Students create a quilt using the three transformations and investigate the ways shapes can be colored to show one-half and one-fourth. They locate lines of symmetry and create a set of directions for making their quilt block.

At this point, you may wish to read another of the books listed in the Paper Quilts Bibliography.

Review with students a model square the transformations that they studied in the previous three lessons. Then review the terms half and fourth. Then assign the children to groups of 4 and give each group four 3-inch by 3-inch paper squares, as well as copies of a quilt pattern, such as the ones on the the overhead. (You may wish to project the sample blocks for the students.)

Encourage students to work together to design a quilt square such that one half of the square is red, one fourth is blue and one fourth is green. Once they have decided on a pattern, each child in the group should color a square in that way. Then ask the students to explore ways to put the four individual squares together to make a Four Patch block. Ask the students to glue the Four Patch block design onto a piece of paper and write the directions for creating it to share with others.

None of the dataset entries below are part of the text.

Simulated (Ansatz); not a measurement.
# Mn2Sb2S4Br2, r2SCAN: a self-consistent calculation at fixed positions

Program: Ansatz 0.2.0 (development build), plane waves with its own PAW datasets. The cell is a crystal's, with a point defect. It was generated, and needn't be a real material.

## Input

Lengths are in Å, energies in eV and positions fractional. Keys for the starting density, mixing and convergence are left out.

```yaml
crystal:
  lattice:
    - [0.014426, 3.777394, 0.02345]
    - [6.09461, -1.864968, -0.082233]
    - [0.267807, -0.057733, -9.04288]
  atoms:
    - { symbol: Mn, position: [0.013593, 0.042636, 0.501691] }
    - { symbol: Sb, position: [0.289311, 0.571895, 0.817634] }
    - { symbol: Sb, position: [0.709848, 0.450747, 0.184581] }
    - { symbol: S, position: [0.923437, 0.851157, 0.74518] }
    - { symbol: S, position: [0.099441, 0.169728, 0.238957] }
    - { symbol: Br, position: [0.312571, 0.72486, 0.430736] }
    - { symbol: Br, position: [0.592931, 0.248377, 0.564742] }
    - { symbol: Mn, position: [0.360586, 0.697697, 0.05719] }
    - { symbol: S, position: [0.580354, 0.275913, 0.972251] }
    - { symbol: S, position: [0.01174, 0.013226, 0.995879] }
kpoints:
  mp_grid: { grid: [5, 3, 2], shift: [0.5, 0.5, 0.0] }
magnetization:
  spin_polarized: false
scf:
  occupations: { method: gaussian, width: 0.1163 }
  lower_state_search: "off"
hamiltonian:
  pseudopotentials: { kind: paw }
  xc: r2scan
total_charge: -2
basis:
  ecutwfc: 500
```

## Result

When the children are ready, call them together to share how they created their Four Patch block designs. Then ask them to point which part of the large design is red, which part is blue, and which part is green. As you discuss with the students how the square was colored, you may wish to color model squares in the same way. Then have students reflect on how they can tell how parts are halves (or quarters) of the whole. You may want to collect these reflections to use as an assessment. As students reflect upon their designs, they should record the "directions" for creating their quilt blocks. Students should also locate lines of symmetry within the quilt designs, both their own and other classmates'.

Assessment Options

1. At this stage of the unit, it is important for students to know:
• the names and effects of the moves
• how to determine equal parts of a whole
• the fractional names one-half and one-fourth and use them correctly
• how to find a line of symmetry
2. The guiding questions help students focus on the mathematics and aid you in understanding the students’ level of knowledge and skill with the mathematical concepts of this lesson.

Questions for Students

1. What type of moves (transformations) did you use? Could you have gotten the same design with other moves?
2. How did you decide what moves to make when you designed the Four part block?
3. When you colored one half of the design, what part was left?
4. Are the halves in each of the squares the same shape? The quarters?
5. What did you do to check that the parts were equal?
6. Did you find a line of symmetry? Was there more than one?

Teacher Reflection

• Which students met all the objectives of this lesson? What extension activities are appropriate for those students?
• Which students are still having difficulty with the objectives of this less
• What additional instructional experiences do they need?
• Are students able to explain their reasoning? Are their reasons logical?
• What vocabulary did students use that might need to be reinforced in the next lesson?

Parts of a Square

3-5
Students investigate the ways shapes can be divided into equal pieces with one or two cuts. The lesson provides a review of the following vocabulary terms: square, triangle, and rectangle; congruent, one-half, and one-fourth. The other lessons in this unit build on this introductory lesson.

Describing Designs

3-5
Students create designs and describe them to a classmate, using fractional and geometric terms. This lesson provides a context for using the following vocabulary terms: horizontal, vertical, square, rectangle, triangle, diagonal, one-half, and one-fourth.

Exploring Flips and Slides

3-5
This lesson builds on the previous two lessons and encourages students to explore the geometric transformations of reflections and translations. Students create a design. Then, using flips and slides, students make a four-part paper "mini-quilt." While the formal terms are reflection and translation, the more informal terms slide and flip are used at this stage. The experience focuses students’ attention on the changes these geometric transformations make in a student-designed quilt square.

Exploring Turns

3-5
This lesson encourages students to explore the geometric transformation of rotation. Students create a design then, using turns, make a four‑part paper "mini-quilt" with that design as the basis. While the formal term is rotation, the more informal turn is used at this grade band. The experience focuses students’ attention on the changes the geometric transformations make in a student-designed quilt square.

Analyzing Designs

3-5
This lesson encourages students to explore the geometric transformation of rotation, reflection and translation more fully. Students create a design then, using flips, turns, and slides, make a 4-part paper "mini-quilt" square with that design as the basis. This experience focuses students’ attention on both the changes produced by the geometric transformations and on line symmetry.

Learning Objectives

Students will:

• Explore ways to color a square to show two and four equal parts.
• Create a four-patch quilt square using flips, slides and turns.
• Use geometric and fractional terms to describe their quilt square.
• Locate lines of symmetry.

NCTM Standards and Expectations

• Describe location and movement using common language and geometric vocabulary.
• Predict and describe the results of sliding, flipping, and turning two-dimensional shapes.